Ron Wilkinson

When it comes to designing today's new residential, commercial, and institutional properties, building construction is a brand new game. The trends of efficiency, productivity, and technology are stronger than ever before and coming together to produce the building excellence required to compete in today's world economy.

The energy crunch of the 1970s was a wake-up call for Americans accustomed to a never-ending supply of cheap heat and power. Not only did energy prices skyrocket, but there was an increasing awareness of the harmful impact of energy production on the environment, including pollution, global warming, and habitat destruction. Contractors working in insulation, thermo-pane windows, premium doors, and waste heat exchangers enjoyed big increases in sales. Builders with a track record in tight envelope construction had an inside track in getting business.

The computer revolution of the 1980s applied modern technology to building HVAC, mechanical, and electrical systems. The application of electronic digital controls promised to produce a more healthy and productive indoor environment while pinching energy pennies. These controls could accurately and economically provide the required ventilation and temperature control in buildings that no longer offered operable windows. Controls contractors scrambled to represent lines of direct digital control (DDC) equipment or market their own products. Since the 1980s, there have been numerous takeovers, name changes, and shakeouts, but DDC equipment still rules. The newest innovations in DDC in the 90s and post-2000 are interactive graphical control interfaces, DDC-linked preventive maintenance systems, and Web-enabled remote system access.

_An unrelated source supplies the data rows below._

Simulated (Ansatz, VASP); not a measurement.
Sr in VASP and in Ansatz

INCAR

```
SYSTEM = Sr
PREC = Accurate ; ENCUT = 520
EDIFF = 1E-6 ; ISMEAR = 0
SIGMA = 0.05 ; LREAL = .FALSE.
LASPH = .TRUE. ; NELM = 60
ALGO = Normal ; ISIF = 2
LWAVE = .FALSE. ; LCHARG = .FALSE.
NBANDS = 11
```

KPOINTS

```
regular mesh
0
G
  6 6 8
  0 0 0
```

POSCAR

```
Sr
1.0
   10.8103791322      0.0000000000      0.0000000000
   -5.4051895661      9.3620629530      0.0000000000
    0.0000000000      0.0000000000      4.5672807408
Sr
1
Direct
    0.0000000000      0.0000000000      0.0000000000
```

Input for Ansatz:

At this point in time, the combination of tightly sealed walls and electronic-brain HVAC systems promises the best of both worlds: lower energy bills and a healthy, productive work environment. This trend towards increasing complexity in building design is coupled with the trend towards increased awareness of the indoor "built" environment. Many office workers still remember buildings that actually had windows that opened. Where does the fresh air come from now? It comes from a computer-controlled HVAC system that needs to work right 100 percent of the time. If a worker feels sleepy on the job, or smells odd odors in the office from time to time, where is that coming from? Many Americans spend half their lives in conditioned environments and are concerned about the safety and health of those spaces. Today's educated, professional workers are more tuned-in than ever to mold and microorganisms in our indoor environment.

Building green cuts energy expenses and also improves the indoor environment.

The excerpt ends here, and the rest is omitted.